Water metering - to be smart, or not to be smart - that is the question
Many of our New Zealand, Australian and UK Energy customers are now actively involved in smart metering initiatives. So, understandably, conversations with our water customers also frequently turn to developments in water metering.
Unsurprisingly, many water utilities are excited about the potential of smarter metering technology. But what is perhaps surprising is that few see its primary role in active residential consumption management just yet, even in water starved Australia.
Why not?
Many see the move from rates to meter based billing as having already achieved a step change in consumer behaviour. Metering water has forced households to evaluate the way they use water and to make savings where possible.
Sure, further behaviour refinement is possible. The Australian Government National Water Commission’s latest publication “ Review of Pricing Reform in the Australian water sector” suggests that even stronger reforms of water pricing models are necessary – such as more accurate cost reflective pricing and some flexibility in tariffs to handle periods of water scarcity – but this doesn’t actually necessitate a wide scale smart meter roll out. In fact, utilities already running an agile, configurable billing system should already be well set up to move down the pricing path recommended by the Commission.
Instead, what is driving current investment in smart water metering technology is its ability to tackle non-water revenue and to optimise infrastructure investment.
Non-revenue water (NRW) losses are crippling many utilities. In many Asian cities, according to the Asian Development Bank, NRW averages 30% of total output, with some utilities experiencing NRW of up to 65%! In Ireland, the figure is believed to be closer to 40% while in Italy and UK for example, figures are around 30% and 19% respectively.
Being able to more accurately, and quickly, pin-point consumption at a meter, street and district level will lead to improved theft prevention and leakage detection. In the same way, being able to accurately analyse consumption at various nodes provides a clear understanding of water use across the network, investments in both supply and distribution can be more accurately balanced with current and potential future demand.
Certainly, smart water meters should provide those benefits and deployments are kicking off in earnest. Just last week, the City of Ottowa announced the roll out of 210,000 smart meters modules, retrofitted to existing water meters , and managed over a fixed network two-way communications infrastructure, at a cost of $25 million (CAD).
But there are also some clever yet relatively inexpensive alternatives emerging.
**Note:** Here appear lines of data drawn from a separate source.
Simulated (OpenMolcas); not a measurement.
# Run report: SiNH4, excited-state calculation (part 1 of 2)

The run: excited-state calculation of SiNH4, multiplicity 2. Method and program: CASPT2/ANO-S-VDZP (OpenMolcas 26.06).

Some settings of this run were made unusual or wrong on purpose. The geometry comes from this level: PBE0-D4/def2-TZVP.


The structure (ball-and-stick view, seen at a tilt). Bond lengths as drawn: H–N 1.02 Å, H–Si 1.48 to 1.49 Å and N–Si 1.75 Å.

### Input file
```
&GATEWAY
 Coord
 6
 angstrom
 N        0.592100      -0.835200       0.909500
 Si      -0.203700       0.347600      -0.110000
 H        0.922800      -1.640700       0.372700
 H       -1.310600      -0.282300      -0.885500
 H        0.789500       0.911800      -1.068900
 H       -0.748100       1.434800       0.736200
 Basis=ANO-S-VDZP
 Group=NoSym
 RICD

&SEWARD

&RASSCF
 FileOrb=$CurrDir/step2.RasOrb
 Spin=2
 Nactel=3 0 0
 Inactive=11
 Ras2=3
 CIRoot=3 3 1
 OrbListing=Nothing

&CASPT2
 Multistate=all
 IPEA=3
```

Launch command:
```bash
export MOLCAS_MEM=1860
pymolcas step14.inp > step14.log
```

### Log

We’ve written about them before but water metering technology provider Outpost Central continues to grow, securing some of the largest Australian Water utilities as customers for its battery operated pulse data logger. It captures granular data consumption at the meter level which is transmitted via the existing mobile communication networks for further analysis. Utilities can use this data to make the right investment decisions at a fraction of the cost of a full advanced meter roll out. And although it doesn’t offer a real time snap shot of consumption like a true smart energy meter it doesn’t really need to. With daily or weekly uploads to a central site with a web front end, commercial and industrial water users are now tracking their water usage, highlighting bad practises or potential leaks long before the quarterly bill arrives.
Hook this up with a high performance back office data management tool and a customer centric billing system and you also have the foundation for a smart residential meter infrastructure. But critically minus the cost, customer push back and media circus that have accompanied many roll outs of advanced metering technologies.
In fact, with a range of smarter water metering technology options and solid return on investment figures that don’t require immediate, large scale, active consumer participation, beleaguered energy executives must now be looking at their water counterparts with some degree of envy.